National Council of Jewish Women, Louisville Section, honored Courier-Journal (C-J) reporter Deborah Yetter with the David Richart Pathway to Justice for Children Award at a program held on Wednesday, October 28, at The Temple.
Section President Joyce Bridge began the proceedings by recognizing Courier-Journal Editor Wes Jackson, former judge Jerry Bowles, State Representative Tom Burch and others who have assisted NCJW in its efforts to help better the lives of women, children and families for over 125 years.
Beth Salamon, state policy advocate for NCJW in Kentucky, reiterated the section’s core belief that progressive ideals put into action can improve the world. In 1975, NCJW and the late David Richart co-sponsored creation of Kentucky Youth Advocates (KYA), to be the independent voice of Kentucky’s children. Richart became KYA’s founding executive director, and when he died in 2011, NCJW established a committee in his name to advocate for the state’s children and recognize those who have worked on their behalf.

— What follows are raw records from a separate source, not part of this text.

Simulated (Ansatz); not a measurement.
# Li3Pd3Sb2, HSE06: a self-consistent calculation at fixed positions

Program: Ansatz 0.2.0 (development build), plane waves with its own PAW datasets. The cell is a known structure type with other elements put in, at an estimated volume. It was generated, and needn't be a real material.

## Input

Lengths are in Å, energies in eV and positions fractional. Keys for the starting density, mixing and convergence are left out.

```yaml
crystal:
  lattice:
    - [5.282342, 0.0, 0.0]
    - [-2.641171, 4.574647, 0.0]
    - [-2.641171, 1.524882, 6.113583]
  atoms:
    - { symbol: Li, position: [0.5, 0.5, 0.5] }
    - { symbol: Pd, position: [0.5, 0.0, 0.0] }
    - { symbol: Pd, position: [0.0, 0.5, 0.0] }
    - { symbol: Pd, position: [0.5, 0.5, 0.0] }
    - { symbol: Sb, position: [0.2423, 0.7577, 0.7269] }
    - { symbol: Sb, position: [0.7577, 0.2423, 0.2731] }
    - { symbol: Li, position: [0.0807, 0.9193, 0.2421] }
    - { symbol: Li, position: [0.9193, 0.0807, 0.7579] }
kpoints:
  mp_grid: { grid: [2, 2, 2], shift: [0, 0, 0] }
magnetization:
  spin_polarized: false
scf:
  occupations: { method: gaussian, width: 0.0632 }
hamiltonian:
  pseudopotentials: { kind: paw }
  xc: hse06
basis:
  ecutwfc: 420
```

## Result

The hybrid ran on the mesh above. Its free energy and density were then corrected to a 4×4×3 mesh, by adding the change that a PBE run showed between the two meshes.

In 2014, the Richart Committee hosted a three-part educational series on the Kentucky’s Child Welfare System and reported that transparency is critical to overseeing the child welfare system and holding those involved accountable.
The committee has been advocating for several bills and recently filed an Amicus Curiae (Friend of the Court) brief in a lawsuit filed by the C-J and the Lexington Herald against the Cabinet for Health and Human Services seeking records of cases where abuse and neglect resulted in child fatality or near fatality. The case had been argued earlier in the day by C-J attorney Jon Fleischaker and a decision is expected in 30-60 days.
Former C-J editor Pam Platt, presented the Richart Award to Yetter. “Debbie never stops,” Platt noted. “She documents, studies, researches, interviews and uses that information to write editorials. Her work has saved lives and her dedication to craft reflects glorious and heroic work.”
Yetter began her remarks by thanking NCJW for its longtime efforts to make life better for Kentucky’s children. She recalled sitting in the audience in 2012 when Representative Burch received the inaugural Pathways Award and was humbled to be the second recipient.
She traced her involvement with the state welfare system to a single case involving a youth in state custody who became a juvenile offender for continually running away. His public defender, Harry Rothgerber, who also was a KYA founder and served on its board for many years, asked her to research the case and she found the organization an invaluable resource for her work on that report and for others as well.
“That led me to David,” she said, “who understood the state’s child welfare system and could speak as an independent advocate.” She went on to write what became an ongoing series of stories about the state’s troubled child protection system – issues that continue to this day. A reporter for more than 30 years, Yetter has spent much of that time covering child abuse, neglect, social services and juvenile justice.
“In thinking about David,” she said, “the Council and this award, it struck me how events and people in our lives intertwine, in this case for the common good. Here I am some 20 years later accepting an award named after David from NCJW, which helped found Kentucky Youth Advocates along with Harry and many others.
“In the interim,” she continued, “Kentucky Youth Advocates has grown into a highly respected, independent research, policy and advocacy group for Kentucky’s children and the Council deserves credit for its vision in helping to organize it nearly 40 years ago.
“This morning,” she added, “I joined with others in Lexington to hear The Courier-Journal, Herald Leader and Todd County Standard argue before the state Court of Appeals over whether the state Cabinet for Health and Family Services can withhold certain information in the cases of children who die or are nearly killed from abuse or neglect. Both gubernatorial candidates promise change by dividing the Cabinet into several parts.”
“I would like to say the system today is better and in many ways it is,” Yetter observed. “But all of you involved in this field know of the acute shortage of resources for children and families and the near-crisis conditions of the state social service system that spill into family courts every day. The only real way to force officials and the public to acknowledge this, I believe, is to force them to look at it. And the best way to do that is through access to courts and records of cases.”
The Richart Committee is co-chaired by Jane Emke and Sonia Levine.